- The Washington Times - Wednesday, February 12, 2014

Lawyers for the son-in-law of Osama bin Laden say the United States has finally granted access to interview the brain behind the Sept. 11 terror attacks, Khalid Sheik Mohammed, at Guantanamo Bay. But the strings that are attached may in effect moot that permission, the attorneys complained.

One of the nine conditions: Attorneys for the Department of Justice and the Department of Defense will have to be present for the interview, The Associated Press reported.

“That could be a deal breaker,” said attorney Stanley Cohen, defense lawyer for Sulaiman Abu Ghaith, to U.S. District Judge Lewis A. Kaplan, AP reported.

Why?

Mohammed has agreed to be interviewed — but only if attorneys for the U.S. government are barred from attending the interview, Mr. Cohen explained.

Mr. Cohen said his team wants to speak with Mohammed to decide whether or not to call him as a witness in their defense case of Abu Ghaith.

Jury selection is supposed to start Feb. 24. Abu Ghaith has been charged with conspiring to kill American citizens as he served in the role of al Qaeda spokesman, shortly after the Sept. 11 terror attacks on U.S. soil.
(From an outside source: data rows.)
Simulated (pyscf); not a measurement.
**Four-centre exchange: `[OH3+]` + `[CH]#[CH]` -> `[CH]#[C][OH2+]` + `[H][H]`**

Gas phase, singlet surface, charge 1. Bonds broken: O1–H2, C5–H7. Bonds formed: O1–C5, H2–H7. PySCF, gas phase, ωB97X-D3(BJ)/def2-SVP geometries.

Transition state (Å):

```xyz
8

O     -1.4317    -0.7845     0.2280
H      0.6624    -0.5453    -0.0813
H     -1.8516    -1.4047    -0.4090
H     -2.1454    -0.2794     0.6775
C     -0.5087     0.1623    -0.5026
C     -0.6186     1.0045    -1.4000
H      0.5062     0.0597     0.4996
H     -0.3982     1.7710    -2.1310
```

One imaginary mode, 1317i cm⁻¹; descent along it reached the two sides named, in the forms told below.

In court papers, defense lawyers described Mohammed as “the most qualified person alive” to help discern what Abu Ghaith knew about al Qaeda plots to kill Americans, AP reported.

Assistant U.S. Attorney Michael Ferrara said the government would stand fast in its conditions. AP reported he told the judge: “Our position’s going to be that we made [Mohammed] available to the defense.”